Description of problem: During upgrade from 4.4 -> 4.5, if CLO upgrades before EO does, fluentd will be updated to write to a '*-write' endpoint which should be an alias but if EO has not yet created the alias then fluent will cause a write index to be created instead. Then when EO upgrades this can cause issues with index management or loss of data that had been written by fluentd already. Version-Release number of selected component (if applicable): 4.4 -> 4.5 How reproducible: Always Steps to Reproduce: 1. Upgrade CLO 2. Check ES indices Actual results: Fluentd causes write index to be created, incorrectly Expected results: Fluentd should wait until the alias is in place and then proceed to push its logs Additional info:
1) should be export the PATH ruby and Library libruby.so.2.5 $oc logs fluentd-k6t8c -c fluentd-init ./wait_for_es_version.sh: line 3: ruby: command not found $docker run -it --entrypoint /opt/rh/rh-ruby25/root/usr/bin/ruby ose-logging-fluentd:v4.5.0 --help /opt/rh/rh-ruby25/root/usr/bin/ruby: error while loading shared libraries: libruby.so.2.5: cannot open shared object file: No such file or directory 2) wait_for_es_version.sh shouldn't be executed when deploying fluentd only.
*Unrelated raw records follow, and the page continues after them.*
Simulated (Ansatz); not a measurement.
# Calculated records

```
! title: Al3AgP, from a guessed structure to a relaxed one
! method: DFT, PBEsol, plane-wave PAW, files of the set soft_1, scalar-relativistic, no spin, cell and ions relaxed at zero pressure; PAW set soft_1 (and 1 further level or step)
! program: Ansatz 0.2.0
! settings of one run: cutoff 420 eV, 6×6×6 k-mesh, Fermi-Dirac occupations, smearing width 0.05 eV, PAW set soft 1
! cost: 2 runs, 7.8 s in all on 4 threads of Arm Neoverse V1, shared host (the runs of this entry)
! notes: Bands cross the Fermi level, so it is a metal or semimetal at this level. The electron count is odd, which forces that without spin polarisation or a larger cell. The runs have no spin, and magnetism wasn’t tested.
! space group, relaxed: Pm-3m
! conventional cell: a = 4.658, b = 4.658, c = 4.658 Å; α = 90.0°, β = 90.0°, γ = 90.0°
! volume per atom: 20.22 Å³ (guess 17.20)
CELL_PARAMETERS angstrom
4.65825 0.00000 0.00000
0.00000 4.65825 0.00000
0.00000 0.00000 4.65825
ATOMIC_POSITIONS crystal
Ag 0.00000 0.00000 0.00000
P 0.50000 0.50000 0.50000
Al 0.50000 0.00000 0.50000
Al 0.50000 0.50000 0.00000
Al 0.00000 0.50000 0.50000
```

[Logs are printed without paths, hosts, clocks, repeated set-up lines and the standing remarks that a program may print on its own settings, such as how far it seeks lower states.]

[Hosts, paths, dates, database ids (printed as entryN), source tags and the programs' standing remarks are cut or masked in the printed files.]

Verified on the CI images 1) Upgrade CLO to 4.6. one fluend is Init:CrashLoopBackOff. $oc get pods fluentd-2cxs9 1/1 Running 0 7m42s fluentd-2mkwn 1/1 Running 0 7m42s fluentd-c6vs2 1/1 Running 0 7m42s fluentd-fkdmv 1/1 Running 0 7m42s fluentd-qcvgv 1/1 Running 0 7m42s fluentd-rtcsn 1/1 Running 0 7m42s fluentd-vn8fd 0/1 Init:CrashLoopBackOff 5 4m33s $ oc logs fluentd-vn8fd -c fluentd-init Elasticsearch is currently version: 5.6.16 - Expecting it to be at least: 6 2) Upgrade EO to 4.6. The ES pods are not Ready during upgrade. no data are received, no -write index. 3) After EO upgrade, the infra-000001, app-000001 are created in ES cluster. The fluentd start to upgrade. The doc.count increase in the old indices(.operatation.xxx and project.xxx indices) and new indices(infra-000001 and app-000001).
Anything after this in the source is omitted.